I know that the inverse of a nonsingular hermitian matrix is also hermitian (symmetric if matrix is real). I also know that a singular hermitian matrix has a hermitian generalized inverse.
But are ALL generalized inverses of a hermitian matrix also hermitian? I could not find an answer anywhere, and the following proof suggests so. Please help me find any mistakes if it is not so.
Definition 1: A matrix $A^- \in \mathbb{C}^{n \times m}$ is a generalized inverse of a matrix $A \in \mathbb{C}^{m \times n}$ if $A A^- A = A$.
Lemma 2: Every hermitian matrix $A \in \mathbb{C}^{n \times n}$ can be decomposed into a product of a matrix and its conjugate transpose: $A = X^\dagger X$, where $X \in \mathbb{C}^{r \times n}$ (proof).
Now, I will take this $X$ and construct a perpendicular (orthogonal) projection matrix onto its column space $C(X)$.
Definition 2: $M \in \mathbb{C}^{n \times n}$ is a perpendicular projection matrix onto $X$ if and only if:
- $v \in C(X) \Rightarrow Mv = v$
- $w \perp C(X) \Rightarrow Mw = 0$
Lemma 3: $M$ is a perpendicular projection matrix onto $C(M) = C(X)$ if and only if:
- $MM = M$
- $M^\dagger = M$
The proof for lemma 3 is taken from Plane Answers to Complex Questions Proposition B.32 and Theorem B.33 and slightly modified to account for complex matrices.

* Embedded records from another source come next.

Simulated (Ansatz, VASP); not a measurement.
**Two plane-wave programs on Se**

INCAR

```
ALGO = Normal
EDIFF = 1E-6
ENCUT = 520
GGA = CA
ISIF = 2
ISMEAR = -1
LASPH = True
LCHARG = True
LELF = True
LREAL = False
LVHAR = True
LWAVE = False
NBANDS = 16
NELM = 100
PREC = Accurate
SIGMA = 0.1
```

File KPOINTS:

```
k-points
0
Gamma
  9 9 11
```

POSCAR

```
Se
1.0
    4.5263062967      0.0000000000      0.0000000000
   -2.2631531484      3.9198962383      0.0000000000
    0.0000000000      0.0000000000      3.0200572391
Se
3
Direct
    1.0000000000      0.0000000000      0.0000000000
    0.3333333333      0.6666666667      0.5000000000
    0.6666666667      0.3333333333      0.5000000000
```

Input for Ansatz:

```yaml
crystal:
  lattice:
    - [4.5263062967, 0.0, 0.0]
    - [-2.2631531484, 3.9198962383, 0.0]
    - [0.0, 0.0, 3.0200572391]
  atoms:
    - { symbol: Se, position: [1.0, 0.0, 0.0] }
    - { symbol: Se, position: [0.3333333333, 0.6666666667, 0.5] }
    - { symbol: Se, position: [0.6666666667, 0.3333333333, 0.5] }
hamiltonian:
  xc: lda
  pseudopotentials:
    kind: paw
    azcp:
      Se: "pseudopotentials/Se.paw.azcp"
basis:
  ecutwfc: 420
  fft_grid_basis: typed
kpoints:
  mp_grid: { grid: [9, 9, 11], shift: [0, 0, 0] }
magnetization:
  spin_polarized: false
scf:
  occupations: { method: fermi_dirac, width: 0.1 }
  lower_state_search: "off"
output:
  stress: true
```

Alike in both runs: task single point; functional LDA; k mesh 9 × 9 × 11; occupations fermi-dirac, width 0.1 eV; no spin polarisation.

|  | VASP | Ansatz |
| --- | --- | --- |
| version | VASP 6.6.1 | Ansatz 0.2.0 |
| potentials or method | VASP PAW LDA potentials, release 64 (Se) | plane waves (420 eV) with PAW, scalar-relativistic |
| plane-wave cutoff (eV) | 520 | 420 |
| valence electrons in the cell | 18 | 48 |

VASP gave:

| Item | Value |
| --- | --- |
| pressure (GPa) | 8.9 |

Lemma 4: Perpendicular projection matrices are unique (Proposition B.34 from Plane Answers to Complex Questions).
Lemma 5: If $G$ is a generalized inverse for $X^\dagger X$, then $X G X^\dagger X = X$ (Proposition B.43 from Plane Answers to Complex Questions).
Lemma 6: The (unique) perpendicular projection matrix onto $C(X)$ is $X (X^\dagger X)^- X^\dagger$.
Proof: Show that this matrix holds properties in definition 2:
For $v \in C(X)$, $v = Xb$ for some $b \in \mathbb{C}^n$. So, using lemma 5: $$X (X^\dagger X)^- X^\dagger v = X (X^\dagger X)^- X^\dagger Xb = Xb = v$$
For $w \perp C(X)$, $X^\dagger w = 0$. So: $$X (X^\dagger X)^- X^\dagger w = 0$$
Since lemma 4 says that perpendicular projection operators are unique, this is the one and only perpendicular projection operator onto $C(X)$.
Since lemma 3 tells us that a perpendicular projection matrix is hermitian, the matrix from lemma 6 must be hermitian:
$$X (X^\dagger X)^- X^\dagger = (X (X^\dagger X)^- X^\dagger )^\dagger = X ((X^\dagger X)^-)^\dagger X^\dagger $$
Since $X^\dagger X = A$, we have:
$$A^- = (A^-)^\dagger $$
This works for any arbitrary hermitian matrix $A$. Does this prove that any generalized inverse of a non-zero hermitian matrix is hermitian?